Back in the 18th century, scientists like Laplace has already pointed out that highly compact objects might prevent their nearby light from escaping. Soon after Einstein published his General Theory of Relativity in the beginning of 20th century, Karl Schwarzschild found a mathematical solution of the theory to describe the spacetime structure of such object with spherical symmetry. That was the prelude to the study of black holes. Later on, Oppenheimer and others through calculation proved that supermassive stars under gravitational force could really collapse to form black holes. By the 70's, astronomers started to carry out systematic observations to look for evidence of black holes in binary system. The flush of observational evidence from the Hubble Space Telescope launched at the end of the 20th century further convinces us that black holes really exist. To the surprise of astronomers, black holes come in various sizes and origins, and are far more complicated than we can think of. For example, the sizes of black holes can vary immensely from a few to a few billions of solar masses! What is more important, the existence of these different kinds of black holes and the respective astronomical phenomena associated with them always brings far-reaching revelation to our understanding of the evolution of stars, galaxies and at last the whole Universe.

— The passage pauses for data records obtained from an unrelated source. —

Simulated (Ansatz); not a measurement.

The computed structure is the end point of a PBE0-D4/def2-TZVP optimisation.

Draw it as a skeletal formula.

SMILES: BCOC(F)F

In the early days, man turned their eyes to the binary systems to look for black holes. From the spectral analysis of the orbit, if the invisible companion of a star in a binary system is 3.5 times heavier than that of the Sun, this dark celestial object is most probably a black hole. We take 3.5 solar masses as the benchmark for judging whether something is a black hole because we know we know that theoretically the mass of other compact objects (like neutron star) cannot exceed that maximum threshold. Otherwise those bodies will collapse under their own gravitational force into black holes. However, it is never an easy task to determine the mass of companion stars in binary systems just by way of spectral analysis. Miscalculations did always happen, as it is difficult to accurately measure factors like the luminosity of the visible stars in the pairs and the tilting of the orbits. Accretion disks formed when compact objects suck in matters of companion stars may also betray the existence of black holes. For neutron stars and black holes, accretion disk will emit high-energy X-rays when matters are spiraling in the compact objects, since immense gravitational force can cause substantial heat up of the matters. Searching for X-ray sources in the sky becomes the most important ways to locate neutron stars and black holes among binary system. 

In recent years, with the help of X-ray satellites, astronomers make remarkable progress in the search of the Holy Grail. The main difference between neutron stars and black holes lies in the fact that neutron star has a solid surface whereas the black hole does not. Studies show that, in a binary system, huge energy is released when matter of companion star fall onto the surface of neutron star. On the contrary, when matter falls into black hole, it together with the energy generated will disappear behind the event horizon. For that reason, X rays emitted by neutron star binaries are stronger and their spectra exhibit special characteristics. For the total energy generated during the accretion process, the part confiscated by a black hole could be 100 times higher than the radiation that can narrowly escape from the formidable gravitational force. Astronomers are almost sure that the dark companions of many X-ray binaries are black holes and not neutron stars. V404 Cygni is one of the most well-known examples.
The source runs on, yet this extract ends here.